Don’t Forget the “Story” Part!

St Lawrence Hall was an important site in the Canadian anti-slavery movement

St Lawrence Hall was an important site in the Canadian anti-slavery movement

The pic at left is of Toronto’s St. Lawrence Hall–an important site in the Canadian abolitionist movement. The Anti-Slavery Society (founded in 1851) invited lecturers such as Frederick Douglass to speak there and the North American Convention of Colored People met here.

I was in Toronto since a very good college friend of mine–now a professor at the University of Michigan–was attending a symposium entitled “Tales of Slavery: Narrative of Slavery, the Slave Trade and Enslavement in Africa.”

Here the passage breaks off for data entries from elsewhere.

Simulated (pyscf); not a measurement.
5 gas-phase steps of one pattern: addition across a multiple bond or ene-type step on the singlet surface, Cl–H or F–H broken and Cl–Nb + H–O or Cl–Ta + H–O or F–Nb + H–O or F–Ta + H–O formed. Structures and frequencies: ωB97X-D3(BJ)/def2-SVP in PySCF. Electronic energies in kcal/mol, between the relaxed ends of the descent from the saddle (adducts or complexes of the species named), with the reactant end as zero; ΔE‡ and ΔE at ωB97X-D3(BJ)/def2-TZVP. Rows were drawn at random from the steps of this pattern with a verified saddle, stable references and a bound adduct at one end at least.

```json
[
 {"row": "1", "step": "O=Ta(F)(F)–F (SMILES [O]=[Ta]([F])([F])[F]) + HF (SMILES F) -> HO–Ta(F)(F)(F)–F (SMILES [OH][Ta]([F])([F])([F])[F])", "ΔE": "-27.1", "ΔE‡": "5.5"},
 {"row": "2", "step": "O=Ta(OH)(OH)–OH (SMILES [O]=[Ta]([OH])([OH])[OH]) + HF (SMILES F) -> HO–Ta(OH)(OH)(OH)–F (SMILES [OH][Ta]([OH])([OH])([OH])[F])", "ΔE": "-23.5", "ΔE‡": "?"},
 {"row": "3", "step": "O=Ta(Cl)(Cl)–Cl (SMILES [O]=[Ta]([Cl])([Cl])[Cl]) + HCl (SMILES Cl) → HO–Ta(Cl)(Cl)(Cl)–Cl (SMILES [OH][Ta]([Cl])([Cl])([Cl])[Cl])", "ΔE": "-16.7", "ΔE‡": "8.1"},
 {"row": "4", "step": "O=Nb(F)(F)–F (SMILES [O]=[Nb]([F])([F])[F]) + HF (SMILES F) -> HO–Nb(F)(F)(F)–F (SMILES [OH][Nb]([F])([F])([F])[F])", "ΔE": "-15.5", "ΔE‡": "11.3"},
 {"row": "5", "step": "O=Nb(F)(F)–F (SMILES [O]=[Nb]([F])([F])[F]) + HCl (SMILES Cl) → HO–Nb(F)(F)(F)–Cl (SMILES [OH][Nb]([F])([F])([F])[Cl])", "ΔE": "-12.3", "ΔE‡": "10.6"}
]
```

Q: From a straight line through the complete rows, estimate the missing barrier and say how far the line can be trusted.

Since my best friend (his wife) and I are writers, he thought we would enjoy a panel on “How Novelists Construct Past Slaveries.” He was right. Given that two of my published stories involved slaves, I was absolutely fascinated. Moderated by Kofi Anyidoho of the Univ. of Ghana, the panelists all spoke on their challenges, inspirations and realizations as they tried to turn history into a story. The panelists included African-Canadian author Lawrence Hill (The Book of Negroes, US title: Someone Knows My Name); South African authors Manu Herbstein (Ama, A Story of the Atlantic Slave Trade) and Yvette Christanse (The Unconfessed); and historian Natalie Davis (Fiction in the Archives, Slaves Onscreen, and Women on the Margins).

I found Mr Hill’s and Ms. Davis’ papers and answers during the Q&A to be the most compelling as I know the feeling of how going through an archives and reading things like lists can get you hyped and trigger questions that become inspirations, such as “Who were they? What were their lives like? What are their stories?”

I also liked Ms. Christanse’s honest answer to a question of “Can anyone write the story of another culture?” Her take on it was that in theory–yes–but there are certain stories that she’d be nervous about taking on, such as that of a Jew during the Holocaust. Chesya and I debate this question constantly, as, is it a matter of “appropriation”? Or as writers, shouldn’t we be able to write about anything or anyone if the facts are straight and the voice is true? That’s a whole other post for another time though.

Having been a history major myself and considering that I write historical fiction, I could see one problem if a historian wishes to create a work veering more towards creative writing than not. A comment was made about “Wondering what other historians would think.” I remember muttering, “We don’t necessarily care what you think. Who are you really writing for?”

Don’t get me wrong. No writer ever wishes to have their facts incorrect or to misinform others, but a creative writer is not the same as an academic writer. We can take some liberties where a historian writing a more non-fiction or scholarly work absolutely should not. We are not writing for scholars, we are weaving a story for the reader and there’s nothing worse than reading a novel that is just a stringing together of the author’s research notes. While I believe historians have the capability to write an engaging story, they have to be able to be skilled enough as a storyteller as well.

History is a great inspiration for fiction, without a doubt, but to make it come alive…one can’t forget the “story” part of it.